Axiom one: 1 + 1 = a; a can be any ‘nature number’ defined by the textbook number system.

When I choose a = 3, then 1 + 1 = 3

Axiom two: all theorems in the real-number (textbook) system is valid, applicable on this new number system.

Axiom three: a + 1 = b, b + 1 = (a + 1) + 1 = a + (1 + 1) ;

If a = 3, then b + 1 = a + (1 + 1) = 3 + 3 = 6

{(b + 1) + 1} can have a few different answers

{(b + 1) + 1} = [b + (1 + 1)] = [b + 3] = [6 + 3] = 9

{(b + 1) + 1} = [(6 + 1) +1] = [7 + 1] = 8

Axiom four: if a formula produces more than one answer, the largest one is the answer. [note: this axiom ensures that every function has only one value.]

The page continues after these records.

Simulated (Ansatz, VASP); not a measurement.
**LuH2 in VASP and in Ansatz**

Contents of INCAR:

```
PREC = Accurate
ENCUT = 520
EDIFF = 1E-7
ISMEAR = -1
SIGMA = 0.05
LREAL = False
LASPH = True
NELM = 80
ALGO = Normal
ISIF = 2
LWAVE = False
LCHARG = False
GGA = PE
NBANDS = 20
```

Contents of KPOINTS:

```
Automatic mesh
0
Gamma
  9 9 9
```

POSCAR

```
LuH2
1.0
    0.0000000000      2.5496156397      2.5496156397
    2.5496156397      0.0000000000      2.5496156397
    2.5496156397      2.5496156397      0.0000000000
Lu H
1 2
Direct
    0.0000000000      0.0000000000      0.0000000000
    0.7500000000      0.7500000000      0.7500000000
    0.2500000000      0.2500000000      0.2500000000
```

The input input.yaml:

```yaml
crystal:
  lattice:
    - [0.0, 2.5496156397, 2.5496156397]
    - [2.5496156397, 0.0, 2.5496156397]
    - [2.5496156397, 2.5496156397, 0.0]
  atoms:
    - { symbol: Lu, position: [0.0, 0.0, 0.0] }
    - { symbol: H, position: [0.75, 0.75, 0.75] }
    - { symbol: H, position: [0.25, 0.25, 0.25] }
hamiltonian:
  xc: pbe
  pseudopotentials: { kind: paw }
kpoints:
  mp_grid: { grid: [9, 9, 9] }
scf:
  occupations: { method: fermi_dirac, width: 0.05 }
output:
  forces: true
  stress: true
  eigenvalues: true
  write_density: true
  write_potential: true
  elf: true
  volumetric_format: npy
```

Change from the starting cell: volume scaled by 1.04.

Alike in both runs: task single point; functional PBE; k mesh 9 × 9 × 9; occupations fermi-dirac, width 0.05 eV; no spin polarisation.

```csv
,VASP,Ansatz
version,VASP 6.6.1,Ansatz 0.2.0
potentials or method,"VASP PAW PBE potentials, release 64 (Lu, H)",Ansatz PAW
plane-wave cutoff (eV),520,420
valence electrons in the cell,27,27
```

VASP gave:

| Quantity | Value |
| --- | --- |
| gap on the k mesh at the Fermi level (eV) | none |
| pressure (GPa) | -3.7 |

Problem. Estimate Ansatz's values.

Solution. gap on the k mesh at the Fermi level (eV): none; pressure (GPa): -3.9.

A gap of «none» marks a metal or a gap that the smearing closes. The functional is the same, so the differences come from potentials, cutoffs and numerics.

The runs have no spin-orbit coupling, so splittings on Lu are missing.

I just made up the above number system, and obviously it will be a mess; but it is still a well-defined number system. After a bit work, we can find many wonderful and strange properties while they might be useless for our daily applications. But, by all means, this is a genuine ‘number system’. In fact, it can be proven that this new number system is ‘isomorphic’ to the nature number system. This is a big issue, and I will not go into any deeper here.

Hi Tienzen (Jeh-Tween) Gong,

Thanks, that is very helpful. It is becoming clear to me our minds work differently when engaged in different disciplines. The vast majority of us may suspect this but we don’t deal with it as a reality of life. The empirical evidence is mounting; each one of us is constructed differently and so significant differences in function appear inevitable. This leads to an inability to agree on any fundamental question, especially amongst experts.